06 — Downloads & Reconstruction
Topic: download flows. Downloads are where the chunked/deduped/packed storage model meets the user’s expectation of “give me my file, fast.” The central tension: storage is optimized for dedup (many small chunks, possibly packed), but download wants few, large, sequential reads. This doc resolves it.
1. Resolution pipeline (version → bytes)
sequenceDiagram
autonumber
participant C as Client
participant GW as Gateway
participant SH as Sharing/Authz
participant S as Storage Coordinator
participant DB as Manifest + Chunk/Pack Index
participant O as Object Store
C->>GW: GET /v1/files/{id}/content (Range optional)
GW->>SH: CheckAccess(principal, node, read)
SH-->>GW: allow
GW->>S: ResolveDownload(version, range?)
S->>DB: content_hash → manifest → chunk refs → locations + tiers
DB-->>S: [{chunk, pack_id|object, offset, len, tier}]
alt any chunk on cold tier
S-->>C: 202 Accepted (rehydrating) — notify when ready (§5)
else all online
S-->>C: plan = presigned GET(s) + ranges (or single URL)

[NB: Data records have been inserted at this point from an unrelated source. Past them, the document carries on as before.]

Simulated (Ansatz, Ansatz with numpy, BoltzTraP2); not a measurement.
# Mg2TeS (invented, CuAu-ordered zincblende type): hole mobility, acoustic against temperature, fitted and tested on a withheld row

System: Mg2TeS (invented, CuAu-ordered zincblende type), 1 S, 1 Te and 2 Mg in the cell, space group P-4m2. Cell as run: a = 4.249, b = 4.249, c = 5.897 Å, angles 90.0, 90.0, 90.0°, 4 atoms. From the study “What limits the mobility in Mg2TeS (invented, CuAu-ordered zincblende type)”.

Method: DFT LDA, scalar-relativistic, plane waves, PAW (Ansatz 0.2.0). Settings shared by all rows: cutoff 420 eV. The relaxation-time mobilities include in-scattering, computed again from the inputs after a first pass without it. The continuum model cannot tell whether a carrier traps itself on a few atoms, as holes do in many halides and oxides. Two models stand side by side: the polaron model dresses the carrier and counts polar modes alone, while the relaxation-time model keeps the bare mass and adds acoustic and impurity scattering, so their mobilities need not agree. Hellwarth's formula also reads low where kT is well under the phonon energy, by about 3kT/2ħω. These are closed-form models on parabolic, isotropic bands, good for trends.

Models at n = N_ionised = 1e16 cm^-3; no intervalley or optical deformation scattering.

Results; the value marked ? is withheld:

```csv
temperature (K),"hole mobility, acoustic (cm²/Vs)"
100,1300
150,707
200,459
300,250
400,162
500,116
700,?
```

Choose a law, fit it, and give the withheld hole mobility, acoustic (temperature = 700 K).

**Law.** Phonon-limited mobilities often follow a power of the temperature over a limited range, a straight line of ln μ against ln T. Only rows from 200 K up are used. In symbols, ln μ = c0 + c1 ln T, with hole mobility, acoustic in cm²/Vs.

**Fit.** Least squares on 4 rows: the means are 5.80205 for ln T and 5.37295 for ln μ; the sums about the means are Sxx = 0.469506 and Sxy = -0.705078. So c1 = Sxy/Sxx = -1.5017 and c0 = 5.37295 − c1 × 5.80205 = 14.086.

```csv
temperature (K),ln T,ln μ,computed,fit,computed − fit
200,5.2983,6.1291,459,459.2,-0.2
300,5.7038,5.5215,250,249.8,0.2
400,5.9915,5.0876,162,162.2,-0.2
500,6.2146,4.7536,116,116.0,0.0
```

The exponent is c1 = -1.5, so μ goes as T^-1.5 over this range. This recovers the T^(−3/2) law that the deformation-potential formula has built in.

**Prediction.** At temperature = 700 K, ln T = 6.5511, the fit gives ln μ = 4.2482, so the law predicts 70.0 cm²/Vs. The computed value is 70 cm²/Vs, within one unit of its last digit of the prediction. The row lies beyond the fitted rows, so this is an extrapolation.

C->>O: GET bytes (direct, presigned, Range)
O-->>C: bytes
C->>C: BLAKE3-verify each chunk/range ([04])
end
Authz is resolved before any URL is issued; presigned URLs are scoped + short- TTL (ADR-0011). Bytes flow client ⇄ provider, not through our compute.
2. Three download shapes (chosen by how the file was stored + who’s asking)
| File / client | How served | Reads |
|---|---|---|
| Small / whole-stored (≤ chunk threshold, 05) | single presigned GET | 1 |
| Large, chunked → smart client (CLI/sync/mobile) | client fetches only missing chunks, reconstructs locally per manifest | N (deduped) |
| Large, chunked → browser / simple | range reads over packs, reassembled (see §4) | N or streamed |
The small-file fast path is why we don’t chunk small files (05 §7): the majority of downloads become a single direct GET with zero reconstruction.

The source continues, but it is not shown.